3. THAT, the orders made on 7th day of July 2017 be stayed pending hearing and determination of the Application or intended Appeal/and further orders of the Court.
4. THAT, Honourable Court be pleased to grant orders or reliefs it deems fit and necessary to grant to meet the ends of justice.
2. The Application was supported by the affidavit of the applicant Joseph Njuguna Njoroge sworn on 12.9.17. The Respondent opposed the Application by way of her replying affidavit sworn on 3.10.17. Parties were directed to file their written submissions and timelines were given. The Respondent filed her submissions in good time but the Applicant filed his on the date the ruling was reserved. In the interest of justice, the Court has consider the submissions by both parties.
3. The time for filing an appeal in this Court from a subordinate Court is 30 days. This is stipulated in Section 79G of the Civil Procedure Act which provides:
Every appeal from a subordinate court to the High Court shall be filed within a period of thirty days from the date of the decree or order appealed against, excluding from such period any time which the lower court may certify as having been requisite for the preparation and delivery to the appellant of a copy of the decree or order:
Provided that an appeal may be admitted out of time if the appellant satisfies the court that he had good and sufficient cause for not filing the appeal in time.
4. Where a party intending to an appeal gets caught up and is unable to file the same within the stipulated time, such party may seek to have an appeal admitted out of time by invoking the proviso to Section 79G. The party must however satisfy the Court that he has good and sufficient reason for not filing the appeal on time.
5. In the present case, the Applicant’s reason for not filing the intended appeal on time is that the orders were made on 17.7.17 at the height of the 2017 general election and his counsel was actively involved in the same upcountry. Upon his return, the time for filing the Appeal had already elapsed. The Applicant contends that the delay is not inordinate.
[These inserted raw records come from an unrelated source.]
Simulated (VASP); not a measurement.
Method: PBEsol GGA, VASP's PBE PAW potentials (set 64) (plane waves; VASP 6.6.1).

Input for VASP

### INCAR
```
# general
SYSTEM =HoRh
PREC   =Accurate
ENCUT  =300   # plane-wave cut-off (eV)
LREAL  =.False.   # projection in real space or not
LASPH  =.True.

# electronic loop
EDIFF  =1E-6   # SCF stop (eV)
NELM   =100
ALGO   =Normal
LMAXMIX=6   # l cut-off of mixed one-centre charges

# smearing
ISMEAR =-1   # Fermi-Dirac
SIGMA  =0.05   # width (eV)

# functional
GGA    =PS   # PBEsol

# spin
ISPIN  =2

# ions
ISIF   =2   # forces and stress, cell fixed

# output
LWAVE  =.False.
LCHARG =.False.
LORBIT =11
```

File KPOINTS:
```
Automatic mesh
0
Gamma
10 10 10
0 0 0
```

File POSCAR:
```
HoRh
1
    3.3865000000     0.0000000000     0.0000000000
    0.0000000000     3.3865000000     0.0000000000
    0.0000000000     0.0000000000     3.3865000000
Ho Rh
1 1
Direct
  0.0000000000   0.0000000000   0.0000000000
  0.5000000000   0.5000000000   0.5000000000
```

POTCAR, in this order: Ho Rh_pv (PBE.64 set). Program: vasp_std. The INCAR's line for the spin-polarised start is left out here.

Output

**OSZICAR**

6. An order for extension of the time to file an appeal is discretionary. Such discretion must however be exercised judicially. The factors to be considered in an application such as the present one were set out by the Court of Appeal in Aviation Cargo Support Limited v St. Mark Freight Services Limited  eKLR as follows:
“For the Court to exercise its discretion in favour of an applicant, the latter must demonstrate to the Court that the delay in lodging the record of appeal is not inordinate and where it is inordinate the applicant must give plausible explanation to the satisfaction of the Court why it occurred and what steps the applicant took to ensure that it came to Court as soon as was practicable.
7. The record shows that the orders were made on 11.7.17 while the Application was filed on 25.2.18. It would appear that the Applicants exceeded the stipulated period for filing the appeal by about 6 weeks. The delay cannot therefore be said to be inordinate.
8. On the question of stay the Court is mindful of the fact that this is a children’s matter. The Court is enjoined by Article 53(2) of the Constitution of Kenya 2010 to make orders that guarantee, secure and protect the best interests of the child. The Article provides as follows:
A child’s best interests are of paramount importance in every matter concerning the child.
9. Further, the Section 4(2) of the Children Act requires that in all actions concerning children undertaken by this Court the best interests of the child shall be a primary consideration:
“In all actions concerning children, whether undertaken by public or private social welfare institutions, courts of law, administrative authorities or legislative bodies, the best interests of the child shall be a primary consideration.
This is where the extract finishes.